This document presents the goals we should have in mind while developing sōzu. It will inform feature decisions, bugfixes and areas of focus.
Sōzu grew from a need at Clever Cloud to handle frequent configuration changes in a reverse proxy. Since the platform follows immutable infrastructure principles, applications move frequently from one virtual machine to another, and the reverse proxy's routing configuration must be updated.
Classical solutions like HAProxy were designed to restart their process on each configuration change. This causes a few issues:
- restarting a proxy's process will cause a temporary spike in CPU and RAM usage (resource usage is duplicated)
- handling lingering connections:
- either we stop the old process and lose the connections it was still handling
- or we keep the old process until connections are done, but we might end up with a lot of old processes if we restart regularly
Changing the proxy's configuration should be a routine task performed at runtime. We should not need to restart an entire process just to handle this.
This means that configuration management must support dynamic changes, so it must be reflected in the tools we use to drive sōzu, and we need to provide good libraries to handle that use case.
instead of reloading an entire state (like hot relading a configuration file), we can push small modifications, like "remove this backend server", or "add this certificate". This gives us more information on the runtime system, like knowing when we can actually drop a backend server (once no more connections are using it).
We should be able to fix the limits in resource usage (CPU, RAM, connections, etc) directly in sōzu's configuration. Instead of indefinitely increasing resource usage under load, we will refuse new traffic right away. This provides back pressure and allows clients to be smart about their retries, and keep a predictable latency and behaviour for existing connections.
Once you started sōzu, it should be able to serve traffic indefinitely. If issues happen that cause a failure, it should not bring down the whole proxy, and it should be able to go back to handling traffic automatically.

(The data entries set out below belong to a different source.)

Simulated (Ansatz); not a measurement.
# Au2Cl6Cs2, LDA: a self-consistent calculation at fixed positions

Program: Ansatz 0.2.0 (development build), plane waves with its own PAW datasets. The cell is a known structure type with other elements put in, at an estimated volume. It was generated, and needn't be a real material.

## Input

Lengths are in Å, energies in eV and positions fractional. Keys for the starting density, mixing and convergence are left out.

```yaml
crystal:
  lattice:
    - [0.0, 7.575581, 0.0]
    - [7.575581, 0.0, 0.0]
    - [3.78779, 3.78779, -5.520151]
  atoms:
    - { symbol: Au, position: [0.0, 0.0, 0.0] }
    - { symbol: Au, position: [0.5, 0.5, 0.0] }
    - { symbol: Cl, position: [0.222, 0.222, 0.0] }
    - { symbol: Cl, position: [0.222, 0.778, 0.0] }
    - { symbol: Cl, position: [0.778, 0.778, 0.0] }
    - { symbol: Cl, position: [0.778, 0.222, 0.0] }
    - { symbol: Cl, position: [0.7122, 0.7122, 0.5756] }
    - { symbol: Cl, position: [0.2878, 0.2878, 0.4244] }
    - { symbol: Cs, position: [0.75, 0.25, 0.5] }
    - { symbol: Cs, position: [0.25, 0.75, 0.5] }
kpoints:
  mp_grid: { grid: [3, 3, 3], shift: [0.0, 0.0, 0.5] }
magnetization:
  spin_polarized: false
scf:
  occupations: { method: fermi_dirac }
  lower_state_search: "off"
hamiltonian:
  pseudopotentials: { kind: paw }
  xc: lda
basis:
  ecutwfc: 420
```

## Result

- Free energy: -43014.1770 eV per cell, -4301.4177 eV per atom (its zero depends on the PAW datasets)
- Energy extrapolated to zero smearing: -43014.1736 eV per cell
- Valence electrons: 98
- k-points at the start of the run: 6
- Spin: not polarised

Side effect of this approach: a binary upgrade should not result in lost traffic.
This is the main driver behind the current multiprocess architecture.
Since sōzu will likely see the traffic from a lot of client connections, and the private keys to their TLS certificates, it should be safe enough to protect its memory.
To that end, we chose Rust for its memory safety features.
Sōzu should have a very predictable behaviour in its memory usage and its latency. Any irregularity should be observed and removed.
This standpoint has driven various decisions:
- Rust allowed us to avoid garbage collection pauses
- preallocations and pooling to avoid some allocations in the hot path
- single threaded, shared nothing architecture to avoid synchronization between cores
While sōzu is able to handle fine grained configuration changes, it is not its role to connect to every configuration management tool under the sun (etcd, kubernetes, etc). Instead, we should provide means to write tools connecting sōzu and the rest of the system.
Going further, the code that handles configuration changes should be reusable outside of sōzu. It is currently quite easy to write a tool that loads a configuration state from a file, get the current state from sōzu, generate a diff then send configuration messages for the diff to sōzu.
Writing configuration tools should be easy enough, and the configuration protocol should be accessible from any language.